I.e. in such case I simply create an empty file of certain size, then format it with some filesystem, and then mount it as a loop.

For example:

    dd if=/dev/zero of="$image" bs=1024K count="$img_size"
    mkfs.xfs "$image"
    sudo mount -o loop "$image" "$mount_path"
    sudo chown $USER:$USER "$mount_path"

hashhar · on May 8, 2017

For iso images you can use fuseiso (https://wiki.archlinux.org/index.php/Fuseiso). While for all other purposes you really should take the time to learn about udisks. ArchWiki would be a great place to start.

shmerl · on May 8, 2017

Interesting, thanks. Control with Polkit makes it flexible.

barrkel · on May 8, 2017

Note that it's not recommended to use journalled filesystems on file-backed loopback devices: http://loop-aes.sourceforge.net/loop-AES.README

This approach is not a useful path to lower overall disk usage IMO because you need to thick provision the directory up front, with an estimate of overall compressed disk usage. That's a recipe for usability pain. Thin provisioning with sparse files won't work well with a COW tree structured backing store like btrfs either.

chungy · on May 8, 2017

btrfs isn't journalled, but all the same, the issue is data integrity in a crash scenario. That will affect btrfs, and frankly, any other filesystem (for example ext2 or ext4-without-journal); imagine if an application depended on syncing files at certain points and the underlying storage stack decided to write out a "sync2" before "sync1" was written out.

wmu · on May 8, 2017

What about data safety? Say, a hard drive got a bad sector, then a whole file is broken. This always stopped me from using system-wide compression. But maybe it's not as bad as I suppose.

hultner · on May 8, 2017

I've personally been running ZFS with LZ4, where checksums handle corruption. Another upside is that LZ4 is fast enough to actually improve I/O throughput, since overhead is negligible. On my jail/container/vm datasets I've seen space reduction upwards 80%, with backup-datasets I've seen around 30% reduction.

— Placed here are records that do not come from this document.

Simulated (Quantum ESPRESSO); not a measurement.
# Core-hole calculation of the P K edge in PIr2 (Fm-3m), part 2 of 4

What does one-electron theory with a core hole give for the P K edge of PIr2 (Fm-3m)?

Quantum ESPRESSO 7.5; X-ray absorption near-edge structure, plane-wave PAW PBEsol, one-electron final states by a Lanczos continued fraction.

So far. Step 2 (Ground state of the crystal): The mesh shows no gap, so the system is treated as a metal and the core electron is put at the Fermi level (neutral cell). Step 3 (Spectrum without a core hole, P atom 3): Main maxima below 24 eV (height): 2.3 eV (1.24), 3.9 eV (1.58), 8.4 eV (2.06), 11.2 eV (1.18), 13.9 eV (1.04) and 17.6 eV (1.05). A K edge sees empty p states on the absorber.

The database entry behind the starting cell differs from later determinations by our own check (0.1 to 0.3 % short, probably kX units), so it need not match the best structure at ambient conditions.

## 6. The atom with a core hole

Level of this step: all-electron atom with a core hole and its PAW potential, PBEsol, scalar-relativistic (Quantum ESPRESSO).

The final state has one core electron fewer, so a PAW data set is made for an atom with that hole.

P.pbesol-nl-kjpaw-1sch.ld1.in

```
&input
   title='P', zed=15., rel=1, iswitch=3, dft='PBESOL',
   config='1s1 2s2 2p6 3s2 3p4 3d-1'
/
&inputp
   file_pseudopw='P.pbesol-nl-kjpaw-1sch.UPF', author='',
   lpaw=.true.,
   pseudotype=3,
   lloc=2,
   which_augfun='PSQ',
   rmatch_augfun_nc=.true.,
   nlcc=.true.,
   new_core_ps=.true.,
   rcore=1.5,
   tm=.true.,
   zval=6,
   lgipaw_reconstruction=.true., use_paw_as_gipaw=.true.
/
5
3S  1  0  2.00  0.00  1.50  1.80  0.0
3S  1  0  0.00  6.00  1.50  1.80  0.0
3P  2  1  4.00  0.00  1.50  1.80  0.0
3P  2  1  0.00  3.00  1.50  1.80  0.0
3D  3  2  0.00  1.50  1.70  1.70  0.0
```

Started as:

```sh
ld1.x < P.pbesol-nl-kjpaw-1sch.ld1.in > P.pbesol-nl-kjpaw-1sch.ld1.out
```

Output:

Another possibility is data deduplication, which is useful if you have plenty of RAM. You can deduplicate across files on block level. However I have only used it sporadically due to the high ram usage.

squarefoot · on May 8, 2017

In case of files primarily composed of redundant data, making 2 or more copies on the fly would still save a lot of space. Might be also useful for working in mixed SSD+HDD environments where less data would be written to the SSD and the HDD would hold copies of the files for safety.

zokier · on May 8, 2017

In theory you should get far better robustness by combined use of compression and FEC/ECC over storing content as-is. In practice this relies on the data being at least somewhat compressible, which might be an issue

dom0 · on May 8, 2017

FS compression does not compress the whole file in one block.

crypto5 · on May 8, 2017

Will this cause double-buffering (one buffer for host FS and another for BTRFS) with doubled RAM consumption?

loeg · on May 8, 2017

The host FS will only buffer compressed pages (so not double), but yeah.

doomrobo · on May 8, 2017

I like this article style a lot. A very cool result, presented clearly and step-by-step, in less than a full screen of text.

vortico · on May 8, 2017

Yes, he had a real world problem, discovered that there's not really a great solution in existence, made a new tool to solve it, and presented it in its entirety, all in a single page.

shmerl · on May 8, 2017

It's not really a new tool, but clever usage of existing tools.

im3w1l · on May 8, 2017

Only thing missing is how to put it in /etc/fstab

LeoPanthera · on May 8, 2017

If you're going to be using it regularly enough to want to put it in fstab, you should probably just allocate a regular partition for it.

Zardoz84 · on May 8, 2017

Or you can simply use directly BTRFS with LZO compression enabled.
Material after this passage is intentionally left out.